Either, one can say they are all subgroups of the general linear group over the complex numbers numbers $\mathbf{GL}(n,\mathbb{C})$. Then, $\mathbf{GL}(n,\mathbb{R})$ is a subgroup of $\mathbf{GL}(n,\mathbb{C})$.

Or one can say that a infinite matrix group is a subgroup of the general linear group $\mathbf{GL}(n,\mathbb{R})$. In this case we can say that $\mathbf{GL}(m,\mathbb{C})\subset \mathbf{GL}(2m,\mathbb{R})$, while a single complex number is represented using a $2\times 2$ matrix.

Is there any particular (e.g. technical) reason to prefer one over the other?


edit:

These following comments from Gallier ("Geometric Methods and Applications", second edition, 2011, p.475) made me wonder:

"As in the real case, the groups $\mathbf{GL}(n, \mathbb{C})$, $SL(n, \mathbb{C})$, $\mathbf{U}(n)$, and $\mathbf{SU}(n)$ are also topological groups (viewed as subspaces of $\mathbb{R}^{2n^2}$ ), and in fact, smooth real manifolds. Such objects are called (real) Lie groups. [...]

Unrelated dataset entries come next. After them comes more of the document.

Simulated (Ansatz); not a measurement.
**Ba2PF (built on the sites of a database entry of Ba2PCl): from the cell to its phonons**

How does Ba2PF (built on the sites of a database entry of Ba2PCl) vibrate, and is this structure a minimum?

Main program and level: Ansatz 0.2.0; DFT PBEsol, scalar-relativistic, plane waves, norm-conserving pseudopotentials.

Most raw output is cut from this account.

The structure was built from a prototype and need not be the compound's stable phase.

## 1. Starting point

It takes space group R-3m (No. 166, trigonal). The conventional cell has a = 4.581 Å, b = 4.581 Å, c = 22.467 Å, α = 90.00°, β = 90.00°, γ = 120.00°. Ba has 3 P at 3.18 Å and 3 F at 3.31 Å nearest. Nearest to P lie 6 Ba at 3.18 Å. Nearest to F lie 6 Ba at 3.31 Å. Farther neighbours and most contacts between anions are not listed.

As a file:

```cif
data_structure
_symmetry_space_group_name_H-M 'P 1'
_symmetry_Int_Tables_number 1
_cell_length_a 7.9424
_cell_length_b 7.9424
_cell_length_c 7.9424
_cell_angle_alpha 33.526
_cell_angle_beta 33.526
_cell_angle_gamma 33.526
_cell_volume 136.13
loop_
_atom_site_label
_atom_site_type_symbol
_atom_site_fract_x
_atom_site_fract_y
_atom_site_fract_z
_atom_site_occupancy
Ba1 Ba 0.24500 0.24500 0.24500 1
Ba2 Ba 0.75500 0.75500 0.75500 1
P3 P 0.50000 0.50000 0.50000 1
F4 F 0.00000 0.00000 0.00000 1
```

It is also possible to define complex Lie groups, which means that they are topological groups and smooth complex manifolds. It turns out that $\mathbf{GL}(n, \mathbb{C})$ and $\mathbf{SL}(n, \mathbb{C})$ are complex manifolds, but not $\mathbf{U}(n)$ and $\mathbf{SU}(n)$. One should be very careful to observe that even though the Lie algebras ${\frak sl}(n, \mathbb{C})$, ${\frak u}(n)$, and ${\frak su}(n)$ consist of matrices with complex coefficients, we view them as real vector spaces. The Lie algebra ${\frak sl}(n, \mathbb{C})$ is also a complex vector space, but ${\frak u}(n)$ and ${\frak su}(n)$ are not! Indeed, if A is a skew-Hermitian matrix, iA is not skew-Hermitian, but Hermitian!"

So, all infinite matrix groups are real manifolds, but only some of them are complex manifolds. So, isn't it conceptually "nicer" to say that $\mathbf{GL}(m,\mathbb{C})\subset \mathbf{GL}(2m,\mathbb{R})$?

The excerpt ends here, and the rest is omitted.